/sci/ - Science & Math

a lot

maths msc here. well the shortest path is 7 the longest is 14, so there are 14 - 7 = 7 different ways.

>>5195612
Not OP, but there's at least 12 ways to do it.

1 right, 7 down, 6 right
2 over, 7 down, 5 right
3 over, 7 down, 4 right
...

And
1 down, 7 right, 6 down
2 down, 7 right, 5 down
3 down, 7 right, 4 down
...

>>5195594
Ignoring the diagonal move for now.
All paths are a permutation of n Rights and n Downs.
Now, with diagonals,
Given a permutation of the above, if you find RD (not DR, only need to consider one of them)in it you can replace with a diagonal to create another path.
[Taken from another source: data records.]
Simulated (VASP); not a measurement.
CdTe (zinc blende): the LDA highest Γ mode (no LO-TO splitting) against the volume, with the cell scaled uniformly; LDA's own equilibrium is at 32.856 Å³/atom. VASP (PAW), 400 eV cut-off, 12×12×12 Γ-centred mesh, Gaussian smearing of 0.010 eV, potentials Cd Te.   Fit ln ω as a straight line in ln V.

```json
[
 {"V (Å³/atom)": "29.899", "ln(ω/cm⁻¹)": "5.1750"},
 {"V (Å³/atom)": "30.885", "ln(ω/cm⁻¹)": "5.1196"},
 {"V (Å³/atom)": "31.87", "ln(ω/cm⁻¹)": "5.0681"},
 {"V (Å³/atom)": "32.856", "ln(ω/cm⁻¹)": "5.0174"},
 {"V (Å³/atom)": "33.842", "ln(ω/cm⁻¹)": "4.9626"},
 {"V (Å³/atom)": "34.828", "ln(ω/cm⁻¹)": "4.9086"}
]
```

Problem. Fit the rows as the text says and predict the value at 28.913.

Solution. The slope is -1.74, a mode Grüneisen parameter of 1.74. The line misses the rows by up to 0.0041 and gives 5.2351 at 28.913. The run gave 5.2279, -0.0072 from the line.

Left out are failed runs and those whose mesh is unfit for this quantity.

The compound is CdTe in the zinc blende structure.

go play with factorials. I hope my reasoning is right

The following argument gives a lower bound to the amount of ways.
For any mxm box incident to the lower right corner the king will have 4*m-1 ways to get in it.
So there are at least [sum_(n=1)^8 (4n-1)] = 136 ways.
This might be exactly it though.

Too tired to think this through properly, so correct me if I'm wrong.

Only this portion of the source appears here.